So you dare to be different. You dare to be in a band that doesn’t even have a spot for a lead guitar. You then max out no less than two bass guitars on a frenzy of distorted overdrive and kick the wall down with some surprisingly effective drumming and then top it all off with some lost in sorrow vocals. You must be a band called…Thin Privilege.
Thin Privilege aren’t a three minute pop song band or, indeed, hardcore sonic extremists. It is true, however, that their songs are oblique and borne of the art-house but, while the volume may be turned up to the max and the attitude may be drawn from sources as far back as The Stooges, the sledgehammer approach is merely a ruse to disguise a more ironic take on the post punk didactic.

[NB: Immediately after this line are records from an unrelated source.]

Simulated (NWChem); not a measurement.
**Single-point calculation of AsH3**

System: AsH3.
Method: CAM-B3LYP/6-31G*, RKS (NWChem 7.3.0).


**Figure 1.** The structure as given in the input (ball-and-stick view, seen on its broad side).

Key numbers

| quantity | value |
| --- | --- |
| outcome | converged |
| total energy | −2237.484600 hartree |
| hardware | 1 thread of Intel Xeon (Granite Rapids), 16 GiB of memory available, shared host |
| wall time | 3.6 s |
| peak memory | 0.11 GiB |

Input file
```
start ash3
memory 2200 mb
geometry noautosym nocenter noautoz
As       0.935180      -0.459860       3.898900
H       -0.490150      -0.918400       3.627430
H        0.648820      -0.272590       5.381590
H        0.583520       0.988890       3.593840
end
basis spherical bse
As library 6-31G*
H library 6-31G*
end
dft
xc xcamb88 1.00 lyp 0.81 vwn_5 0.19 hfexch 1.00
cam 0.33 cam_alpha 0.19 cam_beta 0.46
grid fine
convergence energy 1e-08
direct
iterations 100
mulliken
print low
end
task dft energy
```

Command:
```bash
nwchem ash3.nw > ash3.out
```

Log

You can, for example, hear the ghost of Ian Curtis in the anger of “Hex Charmer” and an echo of Keith Flint decorates the suffering sonics of “Leave The Body”. The end result, however, is too good – too professional even – to be the result of a fortuitous amalgam of influences for there is a plan here and due care and attention has been taken to ensure that it is achievable.
Bands like Thin Privilege give me hope for the future of music. I don’t mean the music business either. I just mean music. Make whatever music you like but be good at it and, if at all possible, do something original for the truth is out there somewhere and we are all looking for it.